Aoling is the main festival of the Konyaks from northern Nagaland. It is celebrated in the first week of April every year, this year Mon will be witnessing the celebration from 1st – 6th April.
The Aoling Festival differs from the more famous Hornbill Festival which is usually held from 1–7 December and takes place at the Kisama Heritage Village which is 12 km from Nagaland’s capital Kohima. The Hornbill Festival is a major tourist attraction and is arranged by the Tourism and Art & Culture Departments to preserve the cultures of all the different tribes in Nagaland.
The Aoling Festival is an authentic tribal festival arranged by the Konyak tribe only. The celebrations for the Aoling Festival are spread across a week. The main purpose of the Aoling Festival is to welcome the spring and new year and to pray for a good harvest. During the Aoling Festival many rituals take place including dancing, feasting and sacrifices that are meant to appease the divine spirits in order to bless the land with a good harvest.

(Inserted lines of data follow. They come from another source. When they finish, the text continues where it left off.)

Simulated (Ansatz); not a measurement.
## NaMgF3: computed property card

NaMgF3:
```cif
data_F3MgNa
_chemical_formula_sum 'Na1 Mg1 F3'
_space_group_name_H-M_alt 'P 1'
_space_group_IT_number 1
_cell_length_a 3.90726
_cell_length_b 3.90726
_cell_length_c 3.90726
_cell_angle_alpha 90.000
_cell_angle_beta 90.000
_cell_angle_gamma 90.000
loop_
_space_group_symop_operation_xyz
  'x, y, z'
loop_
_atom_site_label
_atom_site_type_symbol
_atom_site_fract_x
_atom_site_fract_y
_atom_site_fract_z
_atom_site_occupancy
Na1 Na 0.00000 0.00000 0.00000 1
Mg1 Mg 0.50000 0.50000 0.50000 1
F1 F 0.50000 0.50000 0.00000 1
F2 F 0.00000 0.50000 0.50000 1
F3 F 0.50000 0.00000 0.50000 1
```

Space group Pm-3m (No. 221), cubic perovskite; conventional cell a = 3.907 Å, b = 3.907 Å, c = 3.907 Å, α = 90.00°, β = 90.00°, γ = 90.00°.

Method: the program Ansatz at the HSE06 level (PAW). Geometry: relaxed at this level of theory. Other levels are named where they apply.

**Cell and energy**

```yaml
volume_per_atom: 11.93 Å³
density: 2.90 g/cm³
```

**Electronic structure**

The Hornbill festival is one of the grandest festivals celebrated in Nagaland followed by Aoling festival in terms of importance and grandiosity. The Hornbill festival celebrates the cultures of all the seventeen tribes in Nagaland. However, Aoling is celebrated by a single tribe of Nagaland. The festival is celebrated by the Konyak people. The Konyak tribe is the largest of the seventeen tribes dwelling in Nagaland.The Aoling festival is the biggest festival celebrated in the district of Mon. It signifies the culture of the Konyaks.
Nagaland’s most well known occupants are the people of the Konyak tribe better known as the infamous head hunting tribes. The Konyaks live in the Mon district, a beautiful, wild, hilly area that is the best place in Nagaland to see traditional villages, tattooed tribal warriors and get a fascinating glimpse of a lifestyle so different from the modern world.
One of the highlights of visiting Mon is the intriguing headhunter village of Longwa that straddles the Indo, Myanmar border. The traditional houses display animal skulls, where they would have once displayed human heads and you can visit the opium smoking Angh (the chief/ king).
Every Konyak village is ruled by one king, who obviously displays the more and biggest skulls. This main king can have from 3 to 6 other sub-kings, according to the village size, in order to maintain his social and war supremacy. Every sub-king is in charge of a different part of the village and reports to the main king. All kings are easily recognisable because of the clear blue beads on their legs. The more blue beads layers they wear, the most powerful and respected they are. In the past, kings used to get bribes from the conquered villages all around, even sometimes 50km away from their own village, beating drums on huge carved dead trees to pass messages from villages to villages.
With the exception of these behaviors, the tribal members maintain a very disciplined community life with strict duties and responsibilities for every individual.
Head hunting was prevalent back in the past and the last head hunting was reported to be in the 1969. Severing the head of enemies was a sign of bravery and symbolically represented capturing the enemy’s spirit, which earned the warriors tattoos. Human skulls were often seen stacked around warriors house, but not much a common sight today.